Published April 28th, 2010
The Seifel Report: Make Downtown Development Less Costly
By Sophie Braccini
When Libby Seifel presented her consulting firm's report about the financial feasibility of the Downtown Specific Plan on April 12th to a joint meeting of the Lafayette City Council and Planning Commission, her conclusion was that the combination of current City regulations and a weak economy do not make new development feasible. Seifel identified many constraints that are imposed on developers, such as green certification, need to create open space, constrained building height and set backs, and parking requirements. On April 19th, Planning Commissioners recommended the loosening of some of the rules, while City staff continues to work on the parking situation.
Seifel's team moved from site to site in downtown Lafayette to study how, following the city's menu of standards (a set of rules that developers need to abide by), they would be able to build profitably. According to the menu, developers can build a higher structure if they provide additional benefits to the city, such as free public parking, public artwork or additional open space. Higher buildings mean more revenue, but the city's requirements are so costly that every option studied by Seifel proved to economically unviable.
Parking requirements were pointed out as one of the costly factors, "Four spaces for every 1000 square feet of retail, and five for restaurants, this is a high requirement," said Seifel, adding that for residential sites the requirements were lower, contributing to a better economic outcome for housing construction.
Another reason for the grim prediction is the current economic climate. "The office rents are not high enough to support the cost of building with parking, same with retail," said Seifel, who recommended that the rules be simplified. "I needed a Ph.D. in Planning to do this study," said Seifel with humor, "not a Masters degree." She stressed that the complexity of the menu of standards itself would be a disincentive to developers. Her recommendations were to rethink the parking requirements, allow for greater flexibility of building height, consider raising the density to 35 dwelling units per acre and allow ground floor residential units, "I have concerns about too much retail in the downtown," she added.
"What we saw tonight is a different way to analyze our plans," said Council Member Don Tatzin, "the (Planning) Commission might want to modify the requirements and get some community buy in." Council Member Carl Anduri suggested that local developers give their input, while Mayor Brandt Andersson reminded everyone that the Mercantile was a good example of what was feasible, with a specific height and parking both at ground level and partially underground.

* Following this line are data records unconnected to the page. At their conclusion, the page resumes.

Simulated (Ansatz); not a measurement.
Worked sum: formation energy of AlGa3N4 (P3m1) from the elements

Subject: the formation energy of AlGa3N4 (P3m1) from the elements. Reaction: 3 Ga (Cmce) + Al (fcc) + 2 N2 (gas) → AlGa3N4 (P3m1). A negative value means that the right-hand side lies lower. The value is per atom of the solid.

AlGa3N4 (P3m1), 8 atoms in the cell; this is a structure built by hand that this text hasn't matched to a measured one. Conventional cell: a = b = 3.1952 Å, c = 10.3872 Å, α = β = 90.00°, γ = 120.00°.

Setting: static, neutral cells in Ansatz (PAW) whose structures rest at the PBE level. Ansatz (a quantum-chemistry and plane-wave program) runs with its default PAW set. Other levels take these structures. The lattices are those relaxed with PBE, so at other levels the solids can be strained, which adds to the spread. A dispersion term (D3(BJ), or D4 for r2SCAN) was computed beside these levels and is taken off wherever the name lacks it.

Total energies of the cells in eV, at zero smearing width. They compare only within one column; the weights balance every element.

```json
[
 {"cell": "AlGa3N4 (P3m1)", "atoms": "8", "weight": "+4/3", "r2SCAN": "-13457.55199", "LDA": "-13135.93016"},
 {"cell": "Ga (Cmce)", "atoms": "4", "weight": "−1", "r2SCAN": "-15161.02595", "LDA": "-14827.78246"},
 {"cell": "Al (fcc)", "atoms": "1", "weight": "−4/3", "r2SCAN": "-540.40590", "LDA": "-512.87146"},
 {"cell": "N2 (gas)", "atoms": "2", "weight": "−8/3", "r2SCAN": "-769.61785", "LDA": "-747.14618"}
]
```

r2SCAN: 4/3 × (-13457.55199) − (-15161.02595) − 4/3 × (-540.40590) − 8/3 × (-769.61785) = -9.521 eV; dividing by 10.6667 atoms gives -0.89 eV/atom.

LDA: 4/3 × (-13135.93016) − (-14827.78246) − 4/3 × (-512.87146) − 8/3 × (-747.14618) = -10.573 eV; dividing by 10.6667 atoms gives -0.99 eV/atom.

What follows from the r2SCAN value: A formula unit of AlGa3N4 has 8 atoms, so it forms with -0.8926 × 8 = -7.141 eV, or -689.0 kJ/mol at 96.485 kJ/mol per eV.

The Planning Commission met the following Monday and agreed to recommend some modifications. "The ideas are starting to gel," said Lafayette Planning and Building Manager Niroop Srivatsa, "The Commission thought that the menu of standards was too complicated and could be dropped. They also would like to see a 35-foot limit for building height, or even 45 in some cases, with the establishment of retail design guidelines to manage the height, the bulk and the look of construction."
The parking requirements that, according to Seifel, are a big hindrance to economic development will be difficult to lift until other parking options are found in the retail area. "We are working on a comprehensive parking strategy including a parking inventory," said Srivatsa. The City is willing to purchase land that could be used for parking. "Six months ago we invited a dozen or so property owners to enter into a conversation with us if they wanted to sell their properties. We heard no positive response," said City Manager Steve Falk, "I have, since that time, had conversations with several individuals, and will continue to see if I can find a good prospect for a public parking lot."